Who can I trust? 

Ed Sheeran – Save myself
Growing up, I always watched my mom being alone. Without any friends. I’ve always thought that is was because she simply didn’t have any friends. But turnes out, she just had enough of people letting her down. 
Now, since high school, I’ve always had a lot of friends. But not many of them whom I could actually count on. I’ve ended more friendships and relationships than I’ve had successful ones. 

In the end, who can we really count on? And is it worth being a good friend, when people ends up neglecting you? 

Positions as altruistic, helping hand and victim, are known positions for me. It usually starts with me being altruistic, then me helping someone, and then ending up as the victim. Neglected and forgotten. But there’s a responsibility in whether or not I accept these positions. Unfortunately, as it turns out, these positions are naturally for me. 

I’ve always blame them, the people who neglect me! I guess that I just count on the good in people, on reciprocity. But maybe that is too much to expect? Maybe I should be more selfish and egoistic to be happy? 

Because how can I expect someone to treat me and respect me, when I don’t even treat nor respect myself? 

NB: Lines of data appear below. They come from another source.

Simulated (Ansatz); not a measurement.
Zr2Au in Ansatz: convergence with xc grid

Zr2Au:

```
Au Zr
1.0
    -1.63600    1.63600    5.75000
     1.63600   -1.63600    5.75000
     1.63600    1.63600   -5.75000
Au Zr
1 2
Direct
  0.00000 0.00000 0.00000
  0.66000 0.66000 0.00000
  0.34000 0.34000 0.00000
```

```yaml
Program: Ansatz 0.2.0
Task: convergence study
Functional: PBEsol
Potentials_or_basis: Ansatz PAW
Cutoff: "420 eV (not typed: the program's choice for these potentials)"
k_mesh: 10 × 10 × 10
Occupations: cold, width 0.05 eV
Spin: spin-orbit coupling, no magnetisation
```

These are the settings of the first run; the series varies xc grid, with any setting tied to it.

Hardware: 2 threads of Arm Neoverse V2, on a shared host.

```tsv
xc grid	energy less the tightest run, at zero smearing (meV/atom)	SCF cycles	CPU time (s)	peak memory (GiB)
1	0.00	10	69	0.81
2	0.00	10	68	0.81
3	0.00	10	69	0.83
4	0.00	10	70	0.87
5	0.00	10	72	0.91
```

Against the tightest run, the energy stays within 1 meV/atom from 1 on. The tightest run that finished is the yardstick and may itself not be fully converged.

All I know, is that I am tired, and afraid of ending up like my mom. I am tired of always getting disappointed and hurt. 

Guess I need to save and love myself, before I save someone else. And love myself, before I love someone else. 

Because the rest is too much to expect from people (apparently). 

5 things that makes me mad 

  1. When parents call and act like they want to hear about your life, when they really just want to unload their own shit 
  2. When my fat ex boyfriend looses weight after our breakup and finds a new boyfriend 
  3. Thumps up reply 
  4. Eating disorders 
  5. Late night snacks that turns into a late night feast 

Love?

 

What is love? It is probably all just a construction that society once again has built up. Yet, to be happy, and handle life in our world, we need love. We crave love. Sometimes I wonder if it is a want, or a need? Do we really need love?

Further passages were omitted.